V_current_contact_out = 0.0 # Voltage value of the curve where the current leaves the material.
reading_voltage_surface_0 = 13
reading_voltage_surface_1 = 14
# We define the boundary conditions
from petsc4py.PETSc import ScalarType
u_bc = Function(V)
left_facets = ft.find(inj_current_curve)
left_dofs = locate_dofs_topological(V, mesh.topology.dim-1, left_facets)
bcs = [dirichletbc(ScalarType(V_current_contact_out), left_dofs, V)]
from dolfinx.fem import assemble_scalar, form
from ufl import Measure
dx = Measure("dx", domain=mesh,subdomain_data=ct)
ds = Measure("ds", domain=mesh, subdomain_data=ft)
the_current = 2.0 # Current, in amperes.
J = the_current / assemble_scalar(form(1 * ds(inj_current_curve, domain=mesh)))
print(J)
print('Length of curve where current is injected', assemble_scalar(form(1 * ds(inj_current_curve, domain=mesh))))

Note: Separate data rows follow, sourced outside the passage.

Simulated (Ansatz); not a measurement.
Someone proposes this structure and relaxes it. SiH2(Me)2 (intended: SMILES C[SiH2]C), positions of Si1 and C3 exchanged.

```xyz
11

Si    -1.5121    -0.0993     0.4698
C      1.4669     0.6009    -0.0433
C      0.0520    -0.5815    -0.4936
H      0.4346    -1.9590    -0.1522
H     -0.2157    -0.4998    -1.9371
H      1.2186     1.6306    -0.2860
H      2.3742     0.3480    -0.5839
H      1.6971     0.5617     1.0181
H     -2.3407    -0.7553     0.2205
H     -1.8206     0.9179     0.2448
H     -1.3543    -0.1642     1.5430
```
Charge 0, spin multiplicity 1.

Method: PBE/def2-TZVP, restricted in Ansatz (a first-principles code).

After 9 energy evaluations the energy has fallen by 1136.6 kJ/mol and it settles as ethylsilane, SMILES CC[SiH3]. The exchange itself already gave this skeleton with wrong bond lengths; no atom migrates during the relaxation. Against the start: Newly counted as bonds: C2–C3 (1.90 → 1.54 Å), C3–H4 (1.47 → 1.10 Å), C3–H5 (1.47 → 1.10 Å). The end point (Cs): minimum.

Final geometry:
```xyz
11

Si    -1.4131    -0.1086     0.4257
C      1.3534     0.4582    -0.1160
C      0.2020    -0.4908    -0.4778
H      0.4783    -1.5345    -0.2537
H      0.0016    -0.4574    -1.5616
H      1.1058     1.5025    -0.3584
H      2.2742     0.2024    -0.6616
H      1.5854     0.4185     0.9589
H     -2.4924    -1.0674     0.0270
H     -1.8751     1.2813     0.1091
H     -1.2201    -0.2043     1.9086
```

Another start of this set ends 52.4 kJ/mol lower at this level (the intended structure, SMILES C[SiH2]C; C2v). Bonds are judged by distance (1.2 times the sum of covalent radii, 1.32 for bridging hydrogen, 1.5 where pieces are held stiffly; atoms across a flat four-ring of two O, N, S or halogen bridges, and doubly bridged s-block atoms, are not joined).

print('Length of curve where current leaves the wire', assemble_scalar(form(1 * ds(vanish_voltage_curve, domain=mesh))))
from ufl import dot
# Weak form.
F = dot(grad(u), sigma_tensor * grad(volt))*dx + u * J * ds(vanish_voltage_curve)
# Solve the PDE.
from dolfinx.fem.petsc import NonlinearProblem
from dolfinx.nls.petsc import NewtonSolver
#solve(F == 0, volt, bcs, solver_parameters={"newton_solver":{"relative_tolerance": 1e-11, "absolute_tolerance": 2e-9, "maximum_iterations":1000}})
problem = NonlinearProblem(F, volt, bcs=bcs)
solver = NewtonSolver(MPI.COMM_WORLD, problem)
solver.convergence_criterion = "incremental"
solver.rtol = 1e-4
solver.report = True
from petsc4py import PETSc
ksp = solver.krylov_solver
opts = PETSc.Options()
option_prefix = ksp.getOptionsPrefix()
opts[f"{option_prefix}ksp_type"] = "cg"
opts[f"{option_prefix}pc_type"] = "gamg"
opts[f"{option_prefix}pc_factor_mat_solver_type"] = "mumps"
opts[f"{option_prefix}ksp_max_it"]= 10000
ksp.setFromOptions()
from dolfinx import log
log.set_log_level(log.LogLevel.WARNING)
n, converged = solver.solve(volt)
assert(converged)
print(f"Number of interations: {n:d}")
lu_solver = ksp
viewer = PETSc.Viewer().createASCII("lu_output.txt")
lu_solver.view(viewer)
solver_output = open("lu_output.txt", "r")
for line in solver_output.readlines():
print(line)
avg_voltage_curve_integral_0 = assemble_scalar(form(volt * ds(reading_voltage_surface_0, domain=mesh))) / assemble_scalar(form(1 * ds(reading_voltage_surface_0, domain=mesh)))
avg_voltage_curve_integral_1 = assemble_scalar(form(volt * ds(reading_voltage_surface_1, domain=mesh))) / assemble_scalar(form(1 * ds(reading_voltage_surface_1, domain=mesh)))
voltage_diff = avg_voltage_curve_integral_1 - avg_voltage_curve_integral_0
print(voltage_diff,'voltage measured (V)')
import pyvista
pyvista.set_jupyter_backend("pythreejs")
from dolfinx import plot
u_topology, u_cell_types, u_geometry = plot.create_vtk_mesh(V)
u_grid = pyvista.UnstructuredGrid(u_topology, u_cell_types, u_geometry)
u_grid.point_data["volt"] = volt.x.array.real
u_grid.set_active_scalars("volt")
u_plotter = pyvista.Plotter()
u_plotter.add_mesh(u_grid, show_edges=True)
u_plotter.view_xy()
if not pyvista.OFF_SCREEN:
u_plotter.show()
# Let's visualize the electric field
E_field = -grad(volt)
I wish to visualize E_field in all the geometry, and save the corresponding file(s) (with vtk I guess, but I am unable to do it).